Aggregates

Aggregate functions operate on a series of values and return a single summary value. A query that contains one or more aggregate functions is called a summary query. Aggregates power reporting, dashboards, and any feature that needs counts, totals, or averages from a set of rows — for example, calculating total revenue per vendor or finding the average invoice amount for a given month.

Aggregate functions

The following aggregate functions are available:

Function	Result
`AVG([ALL \| DISTINCT] expression)`	Average of all non-null values in the expression
`SUM([ALL \| DISTINCT] expression)`	Total of all non-null values in the expression
`MIN([ALL \| DISTINCT] expression)`	Lowest non-null value in the expression
`MAX([ALL \| DISTINCT] expression)`	Highest non-null value in the expression
`COUNT([ALL \| DISTINCT] expression)`	Number of non-null values in the expression
`COUNT(*)`	Number of rows selected by the query

Notes on behavior:

ALL is the default and includes all values except nulls.
COUNT(*) is the only form that includes null values.
Apply DISTINCT to exclude duplicate values. It has no effect on MIN or MAX.
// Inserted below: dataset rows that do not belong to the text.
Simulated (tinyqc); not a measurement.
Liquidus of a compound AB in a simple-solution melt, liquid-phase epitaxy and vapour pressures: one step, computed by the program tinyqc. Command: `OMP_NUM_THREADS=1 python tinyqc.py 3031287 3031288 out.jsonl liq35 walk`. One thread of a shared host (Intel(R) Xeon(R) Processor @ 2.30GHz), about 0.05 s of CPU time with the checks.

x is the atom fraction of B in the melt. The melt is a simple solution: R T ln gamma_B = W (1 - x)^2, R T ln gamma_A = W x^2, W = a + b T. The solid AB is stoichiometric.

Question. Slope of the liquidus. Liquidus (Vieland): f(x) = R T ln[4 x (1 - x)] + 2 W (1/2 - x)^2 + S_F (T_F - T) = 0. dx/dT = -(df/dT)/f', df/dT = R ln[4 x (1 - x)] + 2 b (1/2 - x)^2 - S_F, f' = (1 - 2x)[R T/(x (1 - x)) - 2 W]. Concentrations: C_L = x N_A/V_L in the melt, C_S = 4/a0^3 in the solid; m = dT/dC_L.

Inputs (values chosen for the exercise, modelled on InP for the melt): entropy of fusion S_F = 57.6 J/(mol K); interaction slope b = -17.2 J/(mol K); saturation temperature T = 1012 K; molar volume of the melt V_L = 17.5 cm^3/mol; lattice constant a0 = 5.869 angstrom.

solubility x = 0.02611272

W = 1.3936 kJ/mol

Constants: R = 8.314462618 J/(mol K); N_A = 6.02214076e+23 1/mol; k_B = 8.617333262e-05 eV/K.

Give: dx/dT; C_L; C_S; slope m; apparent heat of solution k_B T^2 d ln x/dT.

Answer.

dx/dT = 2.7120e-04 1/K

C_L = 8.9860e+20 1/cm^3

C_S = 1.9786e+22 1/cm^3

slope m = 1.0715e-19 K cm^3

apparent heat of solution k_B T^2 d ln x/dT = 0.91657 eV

The expression in each function is typically a column name.

The following counts all invoices with a balance due and calculates the total amount owed:

SELECT COUNT(*) AS number_of_invoices,
   SUM(invoice_total - payment_total - credit_total) AS total_due
FROM invoices
WHERE invoice_total - payment_total - credit_total > 0;

The following counts invoices, calculates the average, and calculates the total, all filtered by date:

SELECT 'After 1/1/2018' AS selection_date,
   COUNT(*) AS number_of_invoices,
   ROUND(AVG(invoice_total), 2) AS avg_invoice_amt,
   SUM(invoice_total) AS total_invoice_amt
FROM invoices
WHERE invoice_date > '2018-01-01';

The following distinguishes unique vendors from total invoice counts by combining COUNT(DISTINCT ...) and COUNT(...):

SELECT COUNT(DISTINCT vendor_id) AS number_of_vendors,
   COUNT(vendor_id) AS number_of_invoices,
   ROUND(AVG(invoice_total), 2) AS avg_invoice_amt,
   SUM(invoice_total) AS total_invoice_amt
FROM invoices
WHERE invoice_date > '2018-01-01';

GROUP BY and HAVING

The GROUP BY clause groups rows by the values in one or more columns. When you add aggregate functions to the SELECT clause, each aggregate is calculated per group rather than for the entire result set. A single row is returned for each unique combination of grouped values.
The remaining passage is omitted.